Exhibitions Christchurch
EVAN WEBB
Paul Cullen
John Hurrell
Two past graduates of the Canterbury school of Fine Arts recently exhibited at the Brooke-Gifford Gallery. John Hurrell showed a series of different and provocative paintings while Paul Cullen demonstrated his continuing interest and expertise with constructed sculpture.
When Rodin attempted to place his bronze Burghers directly on to the ground in Calais one hundred years ago, he initiated a self-consciousness about bases and pedestals which still concerns modern sculpture. Supporting plinths can visually intrude, especially in the case of constructed sculpture. This concern becomes problematic when the works are so small that they need to be raised off the floor for protection and proper inspection.
Paul Cullen's solution to this is simple and effective. Each of his small, fragile constructions sits on its own table which acts as a base and also becomes part of the work.
PAUL CULLEN
Construction Number 3
This is achieved by integrating the table with the work it supports. The constructions are glued on to the table surfaces which, in turn, carry pencil drawings and plans used to construct the works. Furthermore, the table planes are cut, tilted or rotated, and the constructions conform to these planar shifts. The fact that both are constructed of wood also helps preserve a congruence between the table and the work it supports which might otherwise have been lost because of the unusual scale difference.

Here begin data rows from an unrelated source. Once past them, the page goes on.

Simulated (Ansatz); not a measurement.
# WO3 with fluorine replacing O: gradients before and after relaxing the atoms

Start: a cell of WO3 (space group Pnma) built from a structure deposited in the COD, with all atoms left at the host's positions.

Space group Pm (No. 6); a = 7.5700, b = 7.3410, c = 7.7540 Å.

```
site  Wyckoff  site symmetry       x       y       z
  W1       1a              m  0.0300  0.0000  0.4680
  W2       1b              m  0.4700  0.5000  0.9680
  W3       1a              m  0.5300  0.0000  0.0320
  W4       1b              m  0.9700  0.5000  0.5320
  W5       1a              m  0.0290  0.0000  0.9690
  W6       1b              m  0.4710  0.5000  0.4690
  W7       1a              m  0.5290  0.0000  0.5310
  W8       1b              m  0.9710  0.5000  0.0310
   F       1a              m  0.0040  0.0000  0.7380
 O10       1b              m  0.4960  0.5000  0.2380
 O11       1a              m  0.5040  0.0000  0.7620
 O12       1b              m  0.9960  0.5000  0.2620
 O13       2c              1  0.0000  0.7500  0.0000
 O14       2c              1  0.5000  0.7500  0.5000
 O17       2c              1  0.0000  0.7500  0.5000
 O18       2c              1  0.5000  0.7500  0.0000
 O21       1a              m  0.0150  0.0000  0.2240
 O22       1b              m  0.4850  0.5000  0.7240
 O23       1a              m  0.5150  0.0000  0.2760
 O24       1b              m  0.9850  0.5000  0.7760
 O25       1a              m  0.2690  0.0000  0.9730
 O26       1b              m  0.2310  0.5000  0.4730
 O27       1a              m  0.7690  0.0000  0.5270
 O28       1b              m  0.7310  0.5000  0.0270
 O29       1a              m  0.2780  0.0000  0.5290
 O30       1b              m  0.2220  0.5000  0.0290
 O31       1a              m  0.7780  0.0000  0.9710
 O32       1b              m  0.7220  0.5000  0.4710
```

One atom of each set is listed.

Indeed, the constructions, which are made from fine spruce sticks, are scaled to resemble models of partly completed buildings or boats. As such they protrude from their drawing boards like preliminary sketches of projects yet realised. This sense of process and experiment is further reinforced by the works, as a whole, appearing unfinished.
Unfortunately this concern with process boarders on being contrived because some of the drawings and bits of joinery on the tables bear no apparent relationship to the small works they support. Some of the timber used for building the tables seems simply to be recycled rather than providing a coherent record of the process.
This is both an interesting and an awkward feature of these works. The unaccountable marks and joints add an intriguing visual quality, which looks good, but is at the expense of constructivist virtue.
Of his previous work Cullen has said '... I want everything that's in a work to be there for the reason that it's needed. it's not an ornamentation. It's not there because I thought it looked nice but because it has to be there.'(1)
It seems, therefore, that Cullen's recent work pivots about this problem of successfully marrying the form with the function: or, more specifically, in properly accounting for all the marks and joints he uses.
This is illustrated in Table Series Number 2, where the splaying action of the table legs plays no part in effecting the folding of the table plane. However Table Series Number 4 is a well-conceived and well-resolved work. Its table surface is rotated, allowing one corner to drop slightly over its supporting frame. This disjointed plane allows a shadow to be cast from a flat spruce construction, resulting in a subtle interplay between model, shadow and drawing.
These works entitled Table Series (Disjunctions) were accompanied by several drawings which further explored shifting and articulating planes using 150 metric projections. By presenting the drawings in series Cullen effectively animated them much like comic characters and with the same humorous results.
John Hurrell's recent paintings depart from his previous preoccupation with chance and optical play and instead voice his concern about the quality of local art reviews and commentaries. Consequently, these works, while still having painterly qualities, critically examine an aspect of art usually reserved for critics, philosophers and academics who transmit their ideas in language.
Attempting to convey complex ideas in painting which are usually dealt with in language is very difficult, because painting does not have a semantic structure like language This partly accounts for why some paintings appear esoteric and obscure. However, Hurrell partly overcomes this problem, and gets his message across by resorting to some clever and subtle devices.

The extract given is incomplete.